I am now going to risk compounding the error of working outside my area of expertise. In a recent blogpost, I talked about the revelation that TEPCO engineers were concerned about a GE decision on the placement of the diesel generators at Fukushima, but that nothing was apparently done about their concern. I attributed this to a social tendency no to want to make waves. I can't tell whether the engineers are to be "blamed" for not raising the issue, or whether the issue was raised, but TEPCO management is to be "blamed" for not challenging GE. Whatever the case, I noted that the behavior fits with the fact that I have learned that children in Japan are taught that "the nail that sticks up gets hammered down."
This started me thinking about whether there are other character traits that may influence safety at nuclear facilities, and I recalled the several instances of coverups that have been revealed over the years at different nuclear facilities. The most well known may be the Monju coverup, but there have been others, including one at Fukushima in 2002. Now, no one from any culture really wants to acknowledge a mistake, and in this case, I don't know what Japanese children are taught, but I do recall several experiences when I lived in Japan that make me wonder if there is a different tolerance for error. I do know that I was always taught that we all make mistakes. The point is to learn from them. Maybe Japanese children are taught that. Maybe not.

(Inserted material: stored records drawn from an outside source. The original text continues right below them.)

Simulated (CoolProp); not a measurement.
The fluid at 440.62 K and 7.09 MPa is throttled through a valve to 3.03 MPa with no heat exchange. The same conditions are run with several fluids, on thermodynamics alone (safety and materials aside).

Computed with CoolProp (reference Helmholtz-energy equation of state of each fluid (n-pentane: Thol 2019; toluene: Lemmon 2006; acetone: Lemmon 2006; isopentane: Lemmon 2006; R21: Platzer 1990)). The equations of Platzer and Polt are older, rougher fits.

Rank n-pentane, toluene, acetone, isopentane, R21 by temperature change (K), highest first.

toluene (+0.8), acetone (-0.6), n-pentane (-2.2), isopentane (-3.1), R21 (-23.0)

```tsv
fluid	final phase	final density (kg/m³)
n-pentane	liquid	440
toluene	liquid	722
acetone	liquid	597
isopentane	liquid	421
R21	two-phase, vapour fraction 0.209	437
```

What I do recall though, is several instances where I felt a Japanese person made an inordinate effort to "hide" an error, or even an apparent error. In one case, I was talking to an administrative person about arranging a trip. She was making notes in pencil as I laid out my plans. Several times, I started to propose one schedule, then changed my mind. It was my mistake, really. Each time, she industriously erased what she'd written and rewrote the corrected information. Finally, I asked what she was going to do with the paper. She was only going to use it to type out the travel authorization form. I was left wondering why she didn't just cross out the incorrect information.
I never got a satisfactory answer, but sometime later, someone left me a note telling me that the meeting room for an upcoming meeting had been changed. The note was written on yellow lined paper, but something had been whited out with a liquid erase product. You could see that a mistake had been made, but you couldn't see any more what the mistake was. Again, I wondered why not just cross it out? Why use this product, wait for it to dry, and rewrite over that.
Shortly after that, I was walking down a Tokyo street and a local gym was handing out a promotional product. Such handouts are a long-standing advertising commercial tradition in Japan, and the handouts include small useful items, such as packets of tissue, pencils, pens, and pads of sticky notes, all carrying the corporate name. In this case, I was handed what looked like a pencil, but when I got it home and looked more closely, it was an eraser encased in a plastic tube that could be pushed up as it was used up. I remember thinking at the time that pens and pencils would be good giveaways in the US, but I doubted that anyone would use an eraser. At that point, I jokingly started saying that the Japanese were an "eraser society."
(As an aside, one Japanese person to whom I'd made that statement retorted that their erasers were much better than ours! He was right. Their erasers never smeared the pencil lead. Which probably only reinforced my point.)
Now, perhaps I am blowing a few small observations out of proportion. Perhaps the admin person who erased her notes or the other person who whited out his mistake on a casual note were just a couple of unusually compulsive people. And as I already noted, no one likes to be caught making a mistake, and a lot of individuals will cover up mistakes if they think they can get away from it. I'm sure anyone can find dozens of instances in the US, in Europe, and everywhere else. But these small cases, and the eraser giveaway, and some of the well-publicized cases in the Japanese nuclear industry that went all the way to the top of their organizations, have made me wonder if there isn't something to my observation.
If there is, the response of the Japanese nuclear establishment should be to follow some of the examples outside Japan, where people are trained in the importance of not hiding problems, and there is a concerted effort to foster an environment where people are not punished for admitting errors. And, just as important, the Japanese nuclear establishment needs to see from the examples that the situation outside Japan is far from perfect in this regard. The importance of not covering up mistakes or errors is one that needs continual reinforcement, and maintaining an environment that allows people to come forward about mistakes without fear of retribution is a constant challenge.